Elasticsearch sink

The Elasticsearch sink writes the entities it is given to an Elasticsearch server/cluster.

The _id property is used as the document id. All other properties, except the ones at the root level matching _* or $* are added to the document.

If the input entity has the property $index then this is the index into which the document is written. The $type property is used as the document type. Note that default values for $index and $type can be specified with the default_index and default_type properties.

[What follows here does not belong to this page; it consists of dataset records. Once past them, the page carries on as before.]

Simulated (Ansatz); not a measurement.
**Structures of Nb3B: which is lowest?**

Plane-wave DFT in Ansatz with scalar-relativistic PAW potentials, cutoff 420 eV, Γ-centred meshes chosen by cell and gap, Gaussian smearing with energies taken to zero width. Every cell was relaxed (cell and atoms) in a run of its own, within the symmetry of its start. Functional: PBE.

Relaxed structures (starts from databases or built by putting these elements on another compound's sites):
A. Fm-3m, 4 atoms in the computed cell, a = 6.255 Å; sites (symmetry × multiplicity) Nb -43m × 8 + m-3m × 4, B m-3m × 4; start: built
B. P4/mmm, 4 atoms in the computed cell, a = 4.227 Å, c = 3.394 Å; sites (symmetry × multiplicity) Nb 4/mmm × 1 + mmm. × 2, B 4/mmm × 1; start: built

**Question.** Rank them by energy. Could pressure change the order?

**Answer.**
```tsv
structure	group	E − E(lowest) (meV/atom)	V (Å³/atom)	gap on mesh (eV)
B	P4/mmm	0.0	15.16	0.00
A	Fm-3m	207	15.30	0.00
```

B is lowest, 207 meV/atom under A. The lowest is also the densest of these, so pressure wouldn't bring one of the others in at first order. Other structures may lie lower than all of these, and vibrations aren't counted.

This sink supports batching.

Prototype

{
    "type": "elasticsearch",
    "system": "elasticsearch-system-id",
    "default_index": null,
    "default_type": null
}

Properties

Property

Type

Description

Default

Req

system

String

The id of the Elasticsearch system component to use.

Yes

default_index

String

The index to insert the documents into. This the default value for the $index property on the indexable entities. Note that this is overridable on each entity.

null

default_type

String

The document type to use for the entities. This the default value for the $type property on the indexable entities. Note that this is overridable on each entity.

null

index_mapping_properties

Object

If this is set the specified property mappings are added to the elasticsearch index. See https://www.elastic.co/guide/en/elasticsearch/reference/current/mapping.html for more information. Note that if this property is changed the pipe will be reset if automatic reprocessing is enabled.

example:
{
“dataset”: {“type”: “keyword”},
“namespaces”: {“type”: “keyword”},
“ids”: {“type”: “keyword”},
“refs”: {“type”: “keyword”}
}

null

index_check_document

String

If this is set, the specified elasticsearch document will be used as a marker to check if the elasticsearch index contains data from this pipe. The usecase is to automatically reset the pipe if the elasticsearch index has been emptied by some external process.

If the ‘_source’ field is enabled in the elasticsearch index (this is the default), the pipe will check if the document in the index is identical with the index_check_document value. If ‘_source’ is disabled, the pipe will only check that the document exists in the index.

null

first_run_delete_query

Object

If this is set, the value will be used in a ‘delete_by_query’ call each time this pipe is doing a full run. See https://www.elastic.co/guide/en/elasticsearch/reference/current/docs-delete-by-query.html for the details on how the ‘delete_by_query’ operation works. The value in the first_run_delete_query sink-property is used as the ‘query’.’match’ value in the ‘delete_by_query’ call.

example:
{
“dataset”: “my-source-dataset”
}

null